BOI reporting for companies changing their names
BOI reporting for companies changing their names
BOI reporting for companies changing their names
Summary of findings and actionable guidance for U.S. businesses changing legal names (BOI/FinCEN): Key conclusions (current as of 2026-01-03): - FinCEN’s March 26, 2025 interim final rule (IFR) narrowed the scope of BOI reporting under the Corporate Transparency Act so that only foreign entities that register to do business in the U.S. ("foreign reporting companies") remain required to file BOI with FinCEN.
Domestic entities (entities created by filing with a U.S. Secretary of State or similar office) were exempted and are no longer required to report BOI or to update or correct BOI previously reported to FinCEN. (Federal Register; FinCEN press release; FinCEN BOI page.) - For entities that remain reporting companies (foreign reporting companies), FinCEN’s rule and guidance require reporting companies to file updated BOI reports when any previously reported information changes — including a legal name change — and to do so no later than 30 days after the change.
FinCEN’s Small Entity Compliance Guide and BOI FAQs give examples and state the 30-calendar-day update requirement. (FinCEN FAQs; Small Entity Compliance Guide.) Practical steps/checklist for a company that changes its legal name (what US business owners and LLC founders should do):
Summary of findings and actionable guidance for U.S. businesses changing legal names (BOI/FinCEN): Key conclusions (current as of 2026-01-03): - FinCEN’s March 26, 2025 interim final rule (IFR) narrowed the scope of BOI reporting under the Corporate Transparency Act so that only foreign entities that register to do business in the U.S. ("foreign reporting companies") remain required to file BOI with FinCEN.

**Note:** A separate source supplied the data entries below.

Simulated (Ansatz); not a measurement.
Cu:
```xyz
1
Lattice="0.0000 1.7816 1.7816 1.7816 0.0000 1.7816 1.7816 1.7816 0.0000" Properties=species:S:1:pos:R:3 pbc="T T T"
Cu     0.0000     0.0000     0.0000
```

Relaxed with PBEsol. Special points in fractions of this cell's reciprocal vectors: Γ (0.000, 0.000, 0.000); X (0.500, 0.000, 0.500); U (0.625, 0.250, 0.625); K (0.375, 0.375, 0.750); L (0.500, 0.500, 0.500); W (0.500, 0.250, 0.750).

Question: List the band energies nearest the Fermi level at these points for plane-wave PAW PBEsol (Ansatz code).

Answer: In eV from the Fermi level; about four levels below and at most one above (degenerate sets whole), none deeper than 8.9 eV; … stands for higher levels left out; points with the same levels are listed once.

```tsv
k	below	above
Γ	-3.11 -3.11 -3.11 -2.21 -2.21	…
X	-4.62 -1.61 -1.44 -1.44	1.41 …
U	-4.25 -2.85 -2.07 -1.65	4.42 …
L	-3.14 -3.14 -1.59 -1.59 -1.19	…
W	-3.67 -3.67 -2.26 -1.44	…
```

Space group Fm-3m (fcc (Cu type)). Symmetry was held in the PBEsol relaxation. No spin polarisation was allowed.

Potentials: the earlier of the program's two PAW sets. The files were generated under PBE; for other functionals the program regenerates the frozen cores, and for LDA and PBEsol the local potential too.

Domestic entities (entities created by filing with a U.S. Secretary of State or similar office) were exempted and are no longer required to report BOI or to update or correct BOI previously reported to FinCEN. (Federal Register; FinCEN press release; FinCEN BOI page.) - For entities that remain reporting companies (foreign reporting companies), FinCEN’s rule and guidance require reporting companies to file updated BOI reports when any previously reported information changes — including a legal name change — and to do so no later than 30 days after the change.
FinCEN’s Small Entity Compliance Guide and BOI FAQs give examples and state the 30-calendar-day update requirement. (FinCEN FAQs; Small Entity Compliance Guide.) Practical steps/checklist for a company that changes its legal name (what US business owners and LLC founders should do):
Determine whether you are subject to FinCEN BOI reporting now
confirm whether your company is a "domestic" company (created under U.S. law) or a "foreign reporting company" (formed under foreign law and registered to do business in the U.S.). The IFR made domestic companies exempt; foreign reporting companies still must comply. (FinCEN IFR/press release.)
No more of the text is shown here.